Is your child being bullied or bullying others? The American Justice Department reports that one out of every four children will be bullied sometime during their adolescence. (bullyingstatistics.org.)
With busy schedules and scattered brains, it is possible to overlook what a child or someone close to you might be enduring at school, extracurricular activities or even online. But what does bullying stem from? What are the long-term effects? And, what can people do to help stop it?
Who are the bullies?
Research found that children, who are aggressive or easily frustrated, have issues at home, are overly concerned with popularity or just have friends who bully others, are more likely to bully other students,” said Dr. Adrienne Duke, an Alabama Extension specialist in adolescent development.
Ask yourself how your child’s life is at home, and how it is possibly affecting them outside of the home. It is common to see childhood bullying might as a trivial stage that all children go through at some point, however, there are serious ramifications that can easily stem from it.

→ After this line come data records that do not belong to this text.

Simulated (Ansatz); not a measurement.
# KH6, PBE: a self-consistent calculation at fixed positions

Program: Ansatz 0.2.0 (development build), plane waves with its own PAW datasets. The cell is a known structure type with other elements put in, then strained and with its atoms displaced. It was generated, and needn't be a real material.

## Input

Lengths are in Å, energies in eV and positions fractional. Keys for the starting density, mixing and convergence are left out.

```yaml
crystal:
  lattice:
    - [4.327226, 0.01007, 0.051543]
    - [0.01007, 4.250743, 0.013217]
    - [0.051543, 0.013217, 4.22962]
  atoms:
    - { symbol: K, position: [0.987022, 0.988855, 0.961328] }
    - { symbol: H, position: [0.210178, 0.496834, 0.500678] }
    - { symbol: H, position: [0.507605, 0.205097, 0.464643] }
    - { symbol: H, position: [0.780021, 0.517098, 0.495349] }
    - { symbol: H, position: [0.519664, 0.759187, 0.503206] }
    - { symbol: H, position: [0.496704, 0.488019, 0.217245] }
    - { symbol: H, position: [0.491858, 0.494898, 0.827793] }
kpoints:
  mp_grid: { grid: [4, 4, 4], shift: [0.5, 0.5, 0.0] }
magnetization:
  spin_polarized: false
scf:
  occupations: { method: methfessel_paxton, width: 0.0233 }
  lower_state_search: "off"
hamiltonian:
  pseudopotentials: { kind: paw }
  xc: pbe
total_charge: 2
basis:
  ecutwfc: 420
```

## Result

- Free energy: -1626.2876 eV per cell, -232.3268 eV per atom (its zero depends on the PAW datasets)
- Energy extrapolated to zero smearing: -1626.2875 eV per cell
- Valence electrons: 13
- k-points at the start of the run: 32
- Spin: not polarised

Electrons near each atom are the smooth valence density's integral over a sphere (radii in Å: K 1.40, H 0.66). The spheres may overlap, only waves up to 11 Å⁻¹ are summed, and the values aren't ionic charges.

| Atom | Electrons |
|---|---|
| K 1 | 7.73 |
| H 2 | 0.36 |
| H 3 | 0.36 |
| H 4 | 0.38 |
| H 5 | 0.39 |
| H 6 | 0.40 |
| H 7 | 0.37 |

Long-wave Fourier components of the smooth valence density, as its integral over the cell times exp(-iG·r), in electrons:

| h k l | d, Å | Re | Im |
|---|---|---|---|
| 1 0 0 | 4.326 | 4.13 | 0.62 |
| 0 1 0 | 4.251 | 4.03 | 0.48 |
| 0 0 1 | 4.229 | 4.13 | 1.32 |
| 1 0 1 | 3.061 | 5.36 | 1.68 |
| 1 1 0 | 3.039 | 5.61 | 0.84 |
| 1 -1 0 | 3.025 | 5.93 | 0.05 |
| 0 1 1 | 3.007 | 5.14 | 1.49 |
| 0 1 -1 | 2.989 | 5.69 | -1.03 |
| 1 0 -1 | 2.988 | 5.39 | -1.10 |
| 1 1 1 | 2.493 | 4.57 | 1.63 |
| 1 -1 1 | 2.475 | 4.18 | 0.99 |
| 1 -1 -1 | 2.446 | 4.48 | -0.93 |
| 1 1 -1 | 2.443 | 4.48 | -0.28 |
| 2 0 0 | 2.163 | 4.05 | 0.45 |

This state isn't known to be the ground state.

“Children who exhibit bullying behaviors early, are likely to continue bullying others as they get older. In fact, research suggests that there is a link between school bullying and aggressive or violent behaviors later in life,” said Duke.
According to Dr. Duke, if a child continues to bully others, they may experience many of the negative consequences described above such as criminal activity, dropping out of school, drug and alcohol problems, depression, anxiety and feelings of loneliness.
Why are some children bullied and others not?
Although people try to create profiles for children who are victimized, there is no single factor, but there are many reasons children are targeted, said Duke. Most of the time, children are targeted because they are perceived as different from other children in some way, she said.
Children with physical, intellectual or emotional disabilities often are easily targeted. However, children who bully can also target children with health needs such as food allergies, according to stopbullying.gov.
Often the signs of a child being bullied are masked or hidden by a child because of embarrassment or fear of speaking up. Create a safe environment to talk to a child and listen to them. This action makes it easier for the child to say that he or she is being bullied. Then, one can take the proper steps toward handling the issue.
What are some long-term effects on children who are bullied?
Being bullied at a young age can have an negative effect well into adulthood. According to Duke, if the bullying experiences were traumatic, the memory of those experiences can trigger negative emotions. Many cases of adult, and even teen suicide, stem from bullying, according to bullyingstatistics.org. Along with negative emotional responses, children can also engage in externalizing behaviors that are not only dangerous to themselves, but to others.
“A shocking statistic from the 1990s is that 12 of 15 school shooting cases involved shooters who had a history of being bullied,” said Duke.
What can bystanders do?
Parents can encourage their children to be active when it comes to standing up to bullying. There are several actions witnesses can take to become allies to children who are being bullied. Duke said, three safe ways to step in and help someone are:
- Get the person being bullied away from the situation.
- Get others who don’t support the bullying to step in with you; when you have more than one person taking a stand, you can make a big impact.
- Tell an adult immediately when you see bullying occurring so they can step in.
What is the healing process?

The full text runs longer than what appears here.